An Hour of Watching William Basinski, Blacking Out, and Realizing that Nothing Ever Dies

In a slim-fitting, sequined black jacket, a pair of mirrored Aviators around his eyes, his blonde hair draped over his collarbones, William Basinski walks onto the small stage at National Sawdust in Williamsburg—a few hundred feet from the roof above his loft where he watched the Twin Towers fall on September 11, 2001—and picks up the microphone next to his MacBook Air. “Alright you crazy motherfuckers,” he says in a thick drawl that makes him sound like a Southern lush. His voice is at odds with everything: the careening black and white lines of the walls around him, the purple light that hangs over the room, his reputation as an avant-garde musician, and the weight of the looping compositions that his audience expects. He tells the crowd to sit down. This is going to be “some serious requiem for dead friends and heroes,” he says. “Just close your eyes, because this ain’t gonna be pretty to look at.”

A Shadow in Time, Basinski’s latest album, is cut into two distinct sections. Like every one of his albums, it is an experiment in repetition and expansion: on one side there are short samples, often decaying with each successive loop; on the other, drawn out semi-melodies, mingling with ephemeral noise. Few of Basinski’s records have shown such contrast as Shadow. Here, there are two 20-minute tracks. First is “For David Robert Jones,” a plaintive eulogy for the late David Bowie; the second, “A Shadow in Time,” is a droning, cosmic piece of orchestral minimalism. “This first one sounds like a New Orleans funeral,” he says tonight, flicking his hair back over his left shoulder. “Then we’re going to go to the stars.” The microphone thuds clumsily back onto the table.

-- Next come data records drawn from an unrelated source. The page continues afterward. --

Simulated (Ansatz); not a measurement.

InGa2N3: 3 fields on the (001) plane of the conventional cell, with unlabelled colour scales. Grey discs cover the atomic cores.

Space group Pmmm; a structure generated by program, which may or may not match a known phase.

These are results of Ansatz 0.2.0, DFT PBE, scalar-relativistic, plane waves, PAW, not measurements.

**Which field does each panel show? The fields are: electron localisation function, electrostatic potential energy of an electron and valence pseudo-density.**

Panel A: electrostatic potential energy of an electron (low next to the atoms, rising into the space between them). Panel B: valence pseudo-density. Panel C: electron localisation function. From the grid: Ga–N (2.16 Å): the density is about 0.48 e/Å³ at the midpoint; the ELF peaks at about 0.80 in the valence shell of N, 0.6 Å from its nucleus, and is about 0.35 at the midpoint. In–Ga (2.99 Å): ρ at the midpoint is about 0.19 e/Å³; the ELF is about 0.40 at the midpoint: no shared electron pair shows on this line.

The opening chords of “For David…” struggle through the speakers. Twenty minutes pass and he’s still standing there—the 5-second loop that sounded hopeful at first has slowly been intruded upon by crackles and sinister feedback. A semi-tonal sound interjects—here it sounds like a brutally compressed guitar, but on record it’s a saxophone. It hangs over the track like a buzzsaw bouncing above a femur.